[Cryptography] "Home router warning: They're riddled with known flaws and run ancient, unpatched Linux"

Tom Mitchell mitch at niftyegg.com
Sat Jul 11 14:19:51 EDT 2020


On Sat, Jul 11, 2020 at 8:00 AM Henry Baker <hbaker1 at pipeline.com> wrote:

> At 09:31 PM 7/10/2020, Christian Huitema wrote:
> >Is there a build for the rasp Pi -- or any other hardware -- that is
> specially tuned for this scenario?
>
> Sort of.
>
> There is a build of OpenWRT for the RPi4 ('nightly' -- i.e., it works
> fine, but isn't quite as stable as for the other RPi models

....

> tutorials available for how to make almost any Linux box into a router.
>
> There are 64-bit builds of Linux for the RPi4 which take even better
> advantage of its performance; these also require similar configuration to
> become a router.
>
....

> The RPi4 has a number of USB ports which can be converted into Ethernet
> ports with suitable adapters; make sure your RPi4 USB power supply provides
> enough power (this is not quite as easy as one would like -- you should
> probably *measure* the USB power requirements for each device),


The Pi-zero-w is fun and crazy inexpensive.

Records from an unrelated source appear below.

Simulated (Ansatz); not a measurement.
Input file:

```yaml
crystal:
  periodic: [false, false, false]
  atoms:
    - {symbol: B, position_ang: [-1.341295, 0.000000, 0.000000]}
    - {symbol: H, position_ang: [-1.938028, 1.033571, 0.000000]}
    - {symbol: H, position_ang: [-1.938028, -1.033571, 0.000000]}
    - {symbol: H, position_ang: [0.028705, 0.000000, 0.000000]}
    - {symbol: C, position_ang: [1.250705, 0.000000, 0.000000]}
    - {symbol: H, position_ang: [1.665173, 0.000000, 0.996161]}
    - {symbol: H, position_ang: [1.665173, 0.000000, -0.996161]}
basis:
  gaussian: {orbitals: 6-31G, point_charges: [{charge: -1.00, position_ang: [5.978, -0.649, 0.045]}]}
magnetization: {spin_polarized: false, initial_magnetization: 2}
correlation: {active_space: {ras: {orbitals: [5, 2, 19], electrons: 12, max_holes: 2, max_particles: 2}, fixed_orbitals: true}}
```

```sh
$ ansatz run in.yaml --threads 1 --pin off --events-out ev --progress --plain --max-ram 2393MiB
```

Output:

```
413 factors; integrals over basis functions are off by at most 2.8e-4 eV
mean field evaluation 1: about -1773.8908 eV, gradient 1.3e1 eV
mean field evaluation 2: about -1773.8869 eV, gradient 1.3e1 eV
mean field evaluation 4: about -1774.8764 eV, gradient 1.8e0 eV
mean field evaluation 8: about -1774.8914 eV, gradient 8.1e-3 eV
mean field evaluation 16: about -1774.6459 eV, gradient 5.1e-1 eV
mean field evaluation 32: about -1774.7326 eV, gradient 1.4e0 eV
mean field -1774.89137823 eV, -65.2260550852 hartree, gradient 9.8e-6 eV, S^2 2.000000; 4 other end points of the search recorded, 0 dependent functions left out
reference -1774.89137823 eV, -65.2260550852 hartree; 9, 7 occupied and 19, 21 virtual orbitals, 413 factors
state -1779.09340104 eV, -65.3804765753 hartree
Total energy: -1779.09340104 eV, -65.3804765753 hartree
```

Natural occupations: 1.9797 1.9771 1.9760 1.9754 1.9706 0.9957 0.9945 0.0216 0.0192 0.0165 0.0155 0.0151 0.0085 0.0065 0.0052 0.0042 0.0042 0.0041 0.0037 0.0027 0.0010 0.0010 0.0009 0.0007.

Not a router but local services, NTP, DNS, ssh in, even vpn.
Each simple activity can be run in isolation tested then migrated
to another box (should mention Intel NUC).

Backup and redundancy gets important.

It may be turtles all the way down but they do not need to be the same
species.

The Pi is intended to be educational.  In that regard it is a success.

The Pi-4 now with 4 or 8GB of RAM and a USB C power connector is
sufficiently interesting for more.
An Intel NUC has still more gumption.